Chinese vendor Huawei is doing everything it can to make it impossible for Sweden to sustain its ban.

When Sweden explicitly stated that its 5G vendors can’t use Huawei kit, it created the opportunity for legal challenge that Huawei wasted little time in exploiting. Soon after Sweden appeared to concede that the decision had been legally flawed when it decided to review it, a process that is still underway.

For the review to conclude that the original decision was sound, it would presumably have to present evidence of the alleged security threat posed by Huawei. In an apparent attempt to make that process as difficult as possible, Huawei has made it clear it’s prepared to do pretty much whatever Sweden asks of it, to offer assurance to the contrary.

“We are even willing to meet extraordinary requirements, such as setting up test facilities for our equipment in Sweden, for example, if they want to,” Kenneth Fredriksen, Huawei’s Nordic head, told Reuters. “We are now in the middle of the court process, but we are willing to have pragmatic discussions.”

It’s debatable how effective even special test facilities would be, since they already exist in the UK and that didn’t help Huawei when politics superseded all other considerations. But you can’t fault Huawei’s strategy of challenging Western authorities and governments to justify their actions according to their own rule of law. In principle Huawei is entitled to exactly the same level of legal due process as anyone else in Sweden and elsewhere.

The biggest problem has is that, since political decisions are often made with little regard for due process, it doesn’t take much to sway them one way or the other. So it’s fair to say a recent report alleging Huawei worked with a Chinese AI company to test facial recognition technology that could specifically identify people of Uighur ethnicity won’t have helped its cause.

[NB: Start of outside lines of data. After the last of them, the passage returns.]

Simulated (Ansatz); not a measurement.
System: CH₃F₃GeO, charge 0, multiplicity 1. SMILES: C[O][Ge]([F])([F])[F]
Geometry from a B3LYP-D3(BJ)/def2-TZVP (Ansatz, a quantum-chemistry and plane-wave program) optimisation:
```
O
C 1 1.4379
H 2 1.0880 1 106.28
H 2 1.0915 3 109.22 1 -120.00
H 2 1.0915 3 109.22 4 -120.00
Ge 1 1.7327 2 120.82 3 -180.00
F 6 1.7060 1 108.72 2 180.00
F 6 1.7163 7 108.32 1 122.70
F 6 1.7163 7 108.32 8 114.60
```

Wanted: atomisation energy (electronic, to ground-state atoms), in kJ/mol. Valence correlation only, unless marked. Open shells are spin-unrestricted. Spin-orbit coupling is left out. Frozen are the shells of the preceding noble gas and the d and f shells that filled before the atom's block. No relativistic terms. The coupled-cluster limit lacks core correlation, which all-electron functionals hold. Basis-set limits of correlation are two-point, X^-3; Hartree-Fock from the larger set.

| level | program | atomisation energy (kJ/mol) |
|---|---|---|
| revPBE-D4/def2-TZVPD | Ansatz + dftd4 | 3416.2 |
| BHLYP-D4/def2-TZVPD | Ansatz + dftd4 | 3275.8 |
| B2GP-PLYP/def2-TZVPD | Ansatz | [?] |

Huawei is insisting it’s just a general tech vendor in this context and provided nothing specifically customised for the end purpose, but the story feeds into the narrative around the perceived malevolence of the Chinese state and how that corrupts its companies. In the absence of hard evidence, that narrative is all the US and its allies have needed to justify their sanctions against Huawei and, as a result of this report, it has been strengthened.